You left the house
I often wonder about walks.
I have the scenario sometimes do to a stressful and unatural time. You always think in the back of your deepest reaches of your mind...your dark places you will be okay at your home.
So what the fuck is a home? I find it to be a place of comfort. Just like a piece of toast with a comfortable amount of grape or strawberry jam. I am just wondering because foundationally I am on sand right now.
I don't really have a bed that works. I am not bitching. jUst really knowing ya'll what goes on. My parents dropped the hammers to end all hammers. They want me and my bro gone by the end of October.
IT is really hard. I grew up in this house. And now when I get really stressed and don't understand shit...I have a horrible tendency to cower away and leave the front door. Leave the house and venture on to a walk that let's me know how life is going. And right now my walks have increased. I never use to walk this much.
Given my circumstance which is not that big a deal...I walk a fuck ton. I walk to figure out my girl situation...to be more spirtual with god. To try to figure out what the fuck the universe is pointing me towards. I am not a crash course. Far from that shit...far fucking from it....I am just as great as analogy I can use. A boat with no direction.
I have a degree. I am getting booted out of my house. My parent's call it moving but it's fucking getting hella sugar coated. Moving, leaving all I know is that eventually it will be the last time I walk through my front door.
And realistically, to me, it is fucking sad. So many memories will be swept up during the move. Sure I'll remember them but I won't remember the way they're crafted. The way I fell out of the loft onto a chair, because I am clumsy. My socks were the high kind and I slipped off a ladder. The way I parachuted with our older dog Chaco. Even though, that's not wise jumping onto a bed from a loft. And so many other cool and wonderfull memories.
You left the house they'll say. I'll say yeah I had to grow up and life and the universe pushed me there. It pushed me to experience more than my own backyard, the sights and beautiful smells. The paranormal room that I dare not enter in the night. The bed that doesn't work so well. It squeaks when I even hint at motion. The amazing gaming room T and I built up. We spent our money on consoles when we were younger. The amazing grandeur of the house. The gazeboo which hosted some of the best gatherings and suarees not to mention cool-ass parties.
The neighbors that use to live here. The smell of home. The smell of saftey. The essence of knowing that home was here.

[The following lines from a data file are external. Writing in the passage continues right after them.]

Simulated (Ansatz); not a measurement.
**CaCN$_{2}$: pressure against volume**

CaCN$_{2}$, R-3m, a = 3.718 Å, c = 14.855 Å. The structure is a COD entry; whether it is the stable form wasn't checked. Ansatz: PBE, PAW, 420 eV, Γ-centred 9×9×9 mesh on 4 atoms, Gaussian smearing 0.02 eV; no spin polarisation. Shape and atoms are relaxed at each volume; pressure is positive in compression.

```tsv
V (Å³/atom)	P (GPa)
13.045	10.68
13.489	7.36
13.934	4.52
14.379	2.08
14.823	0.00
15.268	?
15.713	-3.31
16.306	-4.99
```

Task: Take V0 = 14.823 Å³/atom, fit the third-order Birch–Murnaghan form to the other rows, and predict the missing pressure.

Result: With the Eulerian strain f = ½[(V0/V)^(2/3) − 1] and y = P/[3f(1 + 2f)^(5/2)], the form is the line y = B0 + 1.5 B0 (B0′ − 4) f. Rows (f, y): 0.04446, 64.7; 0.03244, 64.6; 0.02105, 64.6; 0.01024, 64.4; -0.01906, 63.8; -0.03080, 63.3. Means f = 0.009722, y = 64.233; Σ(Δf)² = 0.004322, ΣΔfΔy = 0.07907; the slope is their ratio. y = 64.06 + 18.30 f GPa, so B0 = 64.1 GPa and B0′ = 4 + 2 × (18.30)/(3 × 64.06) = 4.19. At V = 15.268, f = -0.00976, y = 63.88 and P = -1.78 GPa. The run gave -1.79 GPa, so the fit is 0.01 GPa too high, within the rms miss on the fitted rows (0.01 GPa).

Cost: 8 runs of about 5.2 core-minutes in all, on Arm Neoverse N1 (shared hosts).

I sit on sand now and much uncertainty. Well the wind keeps blowing. So here's to hoping the next place I live gives me some rumination of comfort.
You left the house. They'll say. Yeah, I had to clear my mind. Of cobwebs, cabobbles, craziness, sadness, depressive feelings, loniless, torturous comments, life-stuff, girl stuff, house stuff, parents, siblings, candor, overwhelming inept souls.
Yeah I did....so how are you? Do you still live at your parent's place they'll say. No, those memories are kept there. There in that old home.